DEVUŠKA S KOROBKOJ
Scen.: Valentin Turkin, Vadim Šeršenevič; F.: Boris Francisson, B. Fil’šin. Scgf: Sergej Kozlovskij; Int.: Anna Sten (Nataša Korestelëva), Vladimir Mihajlov (suo nonno), Vladimir Fogel’ (Fogelev, suo spasimante), Ivan Koval’-Samborskij (Il’ja Snegirëv), Serafima Birman (Madame Iréne), Pavel Pol’ (Nikolaj Matveič, suo marito), Eva Miljutina (Marfuša, governante), V. Popov (controllore biglietti alla stazione); Prod.: Mežrabpom-Rus’; Pri. pro.: 19 aprile 1927; 35mm. L.: 1926 m. D.: 80’ a 20 f/s. Bn.
Film Notes
At Mežrabpom, the experience of Turkin, a screenplay-writer for Protazanov, the metaphorical imagination of Šeršenevič and the constructivist vision of Koslovskij found a perfect fit with Barnet’s irrepressible descriptive ability drawing from real life. In this first comedy, commissioned to boost interest in government bonds, Barnet takes a break from the usual formal approach and from satire, believing them ineffective for creating a Soviet comedy that intended to really reflect byt, that is, everyday life. Deliberately working with a scant screenplay, Barnet placed all his bets on the actors searching for an overall dynamic that got “the maximum effect from each object and character”. He would later confess a pleasant and extraordinary surprise: “an emotional scene can be built not just through editing but with the mise-en-scene itself”.

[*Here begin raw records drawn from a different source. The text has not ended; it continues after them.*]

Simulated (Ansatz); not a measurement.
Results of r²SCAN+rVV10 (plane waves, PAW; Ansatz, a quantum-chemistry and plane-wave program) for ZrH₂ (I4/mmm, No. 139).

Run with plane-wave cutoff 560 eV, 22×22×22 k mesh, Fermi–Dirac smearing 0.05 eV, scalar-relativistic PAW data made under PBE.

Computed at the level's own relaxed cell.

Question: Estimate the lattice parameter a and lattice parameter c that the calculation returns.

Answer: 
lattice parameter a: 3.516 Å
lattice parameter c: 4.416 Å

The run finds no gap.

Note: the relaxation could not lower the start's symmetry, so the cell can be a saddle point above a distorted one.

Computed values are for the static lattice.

As the story unfolds, interspersed with Nataša’s train trips between snowy landscapes and astonishing city scenes, the character’s relationship with objects and space becomes complete. When the girl loses the last train and spends the night with Il’ja, the empty room looks like a kind of Suprematist composition in which the books and large cylinders of the hat boxes are essential shapes that when lined up turn into beds and partitions. The clown-like game created by the actor-characters and object-characters is the only vehicle for sentimental dialogue, expressed in an extraordinary ricochet of hidden impulses and the search for complicity.